Wednesday, Feb. 3rd, 1836 (continued)

Rode out in the evening with some ladies a few miles up the Pecan Point road, north; a beautiful carriage road, over sand and red land, leading up the Banito.  Was informed by Col. Raguet that the lands around the town for three miles from the Principal or Plaza, in all directions, belongs to the town for public use.  If so, and the Trustees or Corporation of the Town could sell or lease them, the town of Nacogdoches might be made very rich, have beautiful squares and walks, and other valuable improvements.  What mighty things might here be done under a good government, with wise laws and a little public spirit among the people.  Here might flourish a populous city, distinguished for opulence, learning, arts, sciences, trade, health and all the blessings and comforts of civilized life.

Weather warm and cloudy, threatening rain.

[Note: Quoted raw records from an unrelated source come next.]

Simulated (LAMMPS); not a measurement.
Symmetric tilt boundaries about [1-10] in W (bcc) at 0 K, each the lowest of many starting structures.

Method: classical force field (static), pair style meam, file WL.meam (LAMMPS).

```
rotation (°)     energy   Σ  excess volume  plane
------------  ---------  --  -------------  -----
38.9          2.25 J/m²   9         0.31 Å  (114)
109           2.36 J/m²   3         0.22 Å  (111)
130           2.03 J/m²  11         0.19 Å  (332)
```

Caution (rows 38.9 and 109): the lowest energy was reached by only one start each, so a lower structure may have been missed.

Thursday, February 4, 1836

I had arranged to leave Nacogdoches today, in company with Mr. T. Savage, an intelligent gentleman of Massachusetts, who has lived some years in Mexico, and who is now going to Galveston Bay to see some lands.  But I could not obtain, in time to start with him, some documents that were promised me, and was compelled to let him depart alone, which I regretted, as he would have been a valuable travelling companion.  He is the gentleman who was imprisoned at ----- in -----, on account of some copper Mexican coin shipped to him from the United States, contrary to the Mexican laws.  See the newspapers of that period.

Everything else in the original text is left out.